How have you managed this growth operationally?
We worked very mean and lean. In 2001 through 2005 it was only my wife Elizabeth and I. We added another person in 2005 to get us through that year and 2006. We started building in 2007 to today where we have 10 full-time people and one part-time person.
Until two years ago we did all of our own housing in-house. It just got to be way too much. We still do our own registration to this day, and we also handle all of our own booth sales. We’re fortunate that we’re able pick up friends and family along the way. We have a lot of volunteers that we call ‘workationers’ and there’s actually a waiting list of people to work our show every year to come and volunteer.
What do you use the volunteers for?
We use them for the reg counter, mostly. We’re pretty generous. We provide their airfare, lodging all their food and beverage, and we give them one show ticket to whatever they want to see.
Who are your full-time folks and what are they responsible for?
Our full-time folks are floor managers. They also oversee the workationers at the various levels. They also have specific duties,. One of them is responsible for overseeing and maintaining our new product showcase. And another one oversees our mothers’ nursing rooms and our blog bistros that we had this year for the first time.
We have two logistics managers that are each responsible for half of the exhibitors, they’re our customer service people. We also have our show production manager who’s responsible for the overall production of the show and being on the floor. Together we do the booth layouts and the floor plans.
Several of them are responsible for our show pavilions. We have a Naturally Kids pavilion, a Modern Child Pavilion and new this year was a Maternity Square Pavilion.
How have you kept the show fresh and exiting over the years?
The show’s been running great, the word of mouth has been tremendous, and you feel like why do you want to mess with success? And we really don’t, we try not to mess with it. But every year we need to infuse it with something that is new or different.
We had two new things this year, one worked out, and one was more difficult to execute than we thought. The first one was we bought out the wi-fi in the exhibit halls.
How much was that?
It was negotiated down to $20,000. But for $20,000 and 1 million square feet that was definitely worth the investment because we now had something to talk to people about.

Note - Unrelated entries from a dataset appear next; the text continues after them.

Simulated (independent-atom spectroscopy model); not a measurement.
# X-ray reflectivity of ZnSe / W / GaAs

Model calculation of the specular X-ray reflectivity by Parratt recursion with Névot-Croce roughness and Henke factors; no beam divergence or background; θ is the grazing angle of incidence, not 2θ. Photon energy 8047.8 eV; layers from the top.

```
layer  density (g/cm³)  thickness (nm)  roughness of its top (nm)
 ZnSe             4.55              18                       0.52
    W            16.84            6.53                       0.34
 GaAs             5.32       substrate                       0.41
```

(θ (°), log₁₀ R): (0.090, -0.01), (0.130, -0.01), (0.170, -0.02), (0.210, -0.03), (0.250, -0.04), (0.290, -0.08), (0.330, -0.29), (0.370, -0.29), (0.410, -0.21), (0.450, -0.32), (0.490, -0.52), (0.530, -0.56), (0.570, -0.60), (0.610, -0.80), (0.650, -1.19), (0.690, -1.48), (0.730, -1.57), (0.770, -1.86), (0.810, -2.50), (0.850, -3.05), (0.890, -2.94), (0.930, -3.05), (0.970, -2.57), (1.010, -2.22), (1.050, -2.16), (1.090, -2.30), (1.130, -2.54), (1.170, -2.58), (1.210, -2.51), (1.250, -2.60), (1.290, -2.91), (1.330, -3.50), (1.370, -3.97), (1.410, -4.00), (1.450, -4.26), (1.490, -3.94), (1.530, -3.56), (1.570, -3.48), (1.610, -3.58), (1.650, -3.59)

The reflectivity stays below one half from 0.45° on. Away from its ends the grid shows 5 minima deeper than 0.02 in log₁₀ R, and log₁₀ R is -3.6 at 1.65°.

We were able to get one of our media publications to sponsor that. We normally have trouble with sponsorships, but in this case, we had an eager partner to do that with.
Every couple years we try to launch a new pavilion. This year we launched Maternity Square. We found that there was a niche in the market that didn’t exist. We knew of several maternity shows that had come and gone in the last few years. So we tried to help the exhibitors and retailers by segmenting them in their own category. We were able to do that pretty quickly, but we also found out, to our frustration, that it’s essential to have a runway show at maternity shows. We’ve never done runway shows, we weren’t that excited to be putting on a runway show and organizing all the props and kids and parents and all the mess that goes along with that.
We assigned a staff person to the pavilion and one of their responsibilities was to get this whole thing together. Our initial plan was to do two shows—child and adult maternity, but we couldn’t get enough of either one to do two full shows. We combined them into one 45-minute show.
It was pretty difficult getting all the products together. We went through an agency for the models.
It turned out excellent. We had 100 chairs and we didn’t know what to expect. We had the runway, the models and an MC and the whole bit. It was standing room only. It was hugely popular.
How does an event like that benefit the show?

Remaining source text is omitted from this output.